Greenpeace wrote to me today. They said:
Greenpeace Senior Forest Campaigner Rolf Skar was on Fox’s America’s Newsroom yesterday morning to talk about Greenpeace’s new “Recycled Tissue and Toilet Paper Guide.” Megyn Kelly issued a challenge to her co-host Bill Hemmer: Could Bill, with his eyes closed, tell the difference between recycled toilet paper and Charmin brand toilet paper, made from 100 percent virgin fiber (no recycled content)?
In the video below, see how Bill thought the recycled paper was actually the fluffy stuff made from ancient forests. At the 1:19 second mark, after Megyn tells Bill that he thought the recycled toilet paper was actually toilet paper made from 100 percent virgin fiber, he sheepishly responds, “Did I blow it?”
No, Bill, you didn’t blow it. But brands like Charmin and Cottonelle are blowing it when they destroy ancient forests to make disposable tissue products that are used once and then thrown away. Greenpeace’s “Recycled Tissue and Toilet Paper Guide” is a credit card-sized shopping guide that helps consumers find the greenest household paper products. In it, Greenpeace gives a thumbs up to brands Green Forest, Natural Value and Seventh Generation, while recommending that shoppers avoid products like Kleenex, Cottonelle, Viva, and Charmin.

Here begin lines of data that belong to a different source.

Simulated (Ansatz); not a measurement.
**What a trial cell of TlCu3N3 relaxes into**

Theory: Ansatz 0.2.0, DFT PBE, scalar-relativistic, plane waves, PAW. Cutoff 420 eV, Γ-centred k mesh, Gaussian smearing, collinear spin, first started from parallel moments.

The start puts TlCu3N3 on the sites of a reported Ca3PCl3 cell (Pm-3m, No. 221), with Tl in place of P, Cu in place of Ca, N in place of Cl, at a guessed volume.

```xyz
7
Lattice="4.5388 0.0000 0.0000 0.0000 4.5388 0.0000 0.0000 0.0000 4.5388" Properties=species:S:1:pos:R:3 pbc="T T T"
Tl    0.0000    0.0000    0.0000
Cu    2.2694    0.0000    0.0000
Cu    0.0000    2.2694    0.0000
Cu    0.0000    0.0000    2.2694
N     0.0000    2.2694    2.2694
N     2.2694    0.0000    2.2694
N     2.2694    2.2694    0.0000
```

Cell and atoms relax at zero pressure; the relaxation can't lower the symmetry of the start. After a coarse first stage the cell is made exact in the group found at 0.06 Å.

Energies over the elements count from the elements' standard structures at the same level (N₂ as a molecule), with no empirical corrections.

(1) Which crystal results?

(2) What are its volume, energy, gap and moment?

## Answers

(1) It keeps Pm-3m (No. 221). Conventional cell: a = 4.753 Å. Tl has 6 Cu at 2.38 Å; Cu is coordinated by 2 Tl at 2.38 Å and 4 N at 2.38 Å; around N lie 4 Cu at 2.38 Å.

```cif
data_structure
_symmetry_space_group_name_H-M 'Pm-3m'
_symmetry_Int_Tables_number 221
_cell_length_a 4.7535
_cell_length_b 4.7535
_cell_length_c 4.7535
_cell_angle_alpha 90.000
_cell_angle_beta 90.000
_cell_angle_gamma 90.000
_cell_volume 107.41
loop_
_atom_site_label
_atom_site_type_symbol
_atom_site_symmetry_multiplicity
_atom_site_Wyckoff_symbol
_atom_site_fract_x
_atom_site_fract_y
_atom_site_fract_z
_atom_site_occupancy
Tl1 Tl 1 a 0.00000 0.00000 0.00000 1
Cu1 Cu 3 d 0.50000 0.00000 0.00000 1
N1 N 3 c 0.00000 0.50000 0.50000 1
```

The New York Times did a story on this issue last week in an article “Mr. Whipple Left It Out: Soft Is Rough on Forests.” The reporter, Leslie Kaufman, writes:
But fluffiness comes at a price: millions of trees harvested in North America and in Latin American countries, including some percentage of trees from rare old-growth forests in Canada. Although toilet tissue can be made at similar cost from recycled material, it is the fiber taken from standing trees that help give it that plush feel, and most large manufacturers rely on them.
Customers “demand soft and comfortable,” said James Malone, a spokesman for Georgia Pacific, the maker of Quilted Northern. “Recycled fiber cannot do it.”
Fox’s Bill Hemmer seems to disagree.